Track and analyze query execution patterns, query bands, and historical query performance to understand system workload characteristics and identify optimization opportunities using real-time MCP resources and tools.

🔍 Enhanced Capabilities

This skill now leverages real-time query monitoring resources!

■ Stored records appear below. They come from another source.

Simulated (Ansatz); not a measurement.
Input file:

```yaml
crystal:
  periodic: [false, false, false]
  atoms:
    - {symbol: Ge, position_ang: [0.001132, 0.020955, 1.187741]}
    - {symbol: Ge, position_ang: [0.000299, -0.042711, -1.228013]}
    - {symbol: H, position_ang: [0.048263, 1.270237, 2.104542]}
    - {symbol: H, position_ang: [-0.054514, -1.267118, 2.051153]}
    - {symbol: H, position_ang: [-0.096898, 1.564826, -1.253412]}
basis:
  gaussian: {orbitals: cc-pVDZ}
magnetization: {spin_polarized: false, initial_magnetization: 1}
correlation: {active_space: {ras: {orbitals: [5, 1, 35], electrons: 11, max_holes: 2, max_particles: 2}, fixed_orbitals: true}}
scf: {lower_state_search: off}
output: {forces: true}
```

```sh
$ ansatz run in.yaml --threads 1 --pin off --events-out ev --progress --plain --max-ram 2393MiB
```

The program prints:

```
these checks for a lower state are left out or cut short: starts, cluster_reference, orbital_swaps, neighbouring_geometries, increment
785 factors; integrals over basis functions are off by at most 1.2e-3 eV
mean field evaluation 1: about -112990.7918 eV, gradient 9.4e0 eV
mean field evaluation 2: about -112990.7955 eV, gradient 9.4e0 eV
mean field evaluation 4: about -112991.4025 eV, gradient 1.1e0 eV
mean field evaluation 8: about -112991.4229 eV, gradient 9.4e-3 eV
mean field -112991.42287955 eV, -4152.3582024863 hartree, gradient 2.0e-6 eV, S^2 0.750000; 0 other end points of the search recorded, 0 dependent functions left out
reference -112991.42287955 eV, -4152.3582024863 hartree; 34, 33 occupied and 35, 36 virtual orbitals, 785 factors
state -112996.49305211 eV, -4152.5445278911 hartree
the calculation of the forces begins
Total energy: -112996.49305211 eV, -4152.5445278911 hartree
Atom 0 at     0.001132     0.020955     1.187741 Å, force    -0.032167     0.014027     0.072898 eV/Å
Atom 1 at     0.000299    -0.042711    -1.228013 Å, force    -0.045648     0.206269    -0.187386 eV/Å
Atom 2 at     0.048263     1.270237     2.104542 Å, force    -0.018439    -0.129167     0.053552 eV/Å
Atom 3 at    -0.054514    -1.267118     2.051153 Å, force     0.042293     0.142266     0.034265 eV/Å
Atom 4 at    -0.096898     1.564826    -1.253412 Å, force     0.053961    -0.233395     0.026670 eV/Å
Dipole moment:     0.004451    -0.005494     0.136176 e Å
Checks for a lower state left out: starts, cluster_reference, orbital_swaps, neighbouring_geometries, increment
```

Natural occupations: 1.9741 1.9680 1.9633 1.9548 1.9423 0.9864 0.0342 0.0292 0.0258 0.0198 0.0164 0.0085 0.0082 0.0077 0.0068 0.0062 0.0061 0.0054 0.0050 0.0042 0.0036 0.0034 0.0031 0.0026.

With tdwm-mcp v1.5.0, this skill provides:

  • REAL-TIME QUERY TRACKING - Instant query data without database overhead
  • QUERY BAND ANALYSIS - Understand workload classification
  • HISTORICAL LOGS - Analyze past query performance
  • TASM EVENT HISTORY - Track classification decisions and delays
  • INTEGRATED METRICS - Query performance + resource usage in one view

Instructions

When to Use This Skill

  • User wants to analyze query performance trends
  • Need to track queries by application or user type
  • Investigating query patterns by query band
  • Reviewing historical query execution
  • Analyzing throttle delays and workload classification
  • Identifying slow or resource-intensive queries

Available MCP Tools

Query Monitoring:

  • list_query_band - Display query bands by type (transaction, profile, session)
  • show_query_log - Access historical query execution logs
  • list_sessions - View currently executing queries (with session context)
  • show_session_sql_text - Get SQL text for specific session
  • show_tasm_even_history - Review TASM classification decisions

Analysis:

  • show_tdwm_summary - Workload distribution context
  • show_tasm_statistics - TASM rule effectiveness
  • show_trottle_statistics - Throttle impact on queries
  • list_delayed_request - Queries in delay queue

Available MCP Resources (NEW ✨)

Real-Time Query Data:

  • tdwm://system/sessions - Active queries (part of session data)
  • tdwm://system/delayed-queries - Queries waiting in delay queues
  • tdwm://system/summary - Query distribution across workloads
  • tdwm://system/throttle-statistics - Throttle delays per workload

Historical Analysis:

  • Query logs accessed via show_query_log tool
  • TASM events accessed via show_tasm_even_history tool

Reference:

  • tdwm://reference/query-states - Query execution states
  • tdwm://reference/delay-reasons - Why queries are delayed

Step-by-Step Workflow

Phase 1: Quick Assessment (Use Resources First)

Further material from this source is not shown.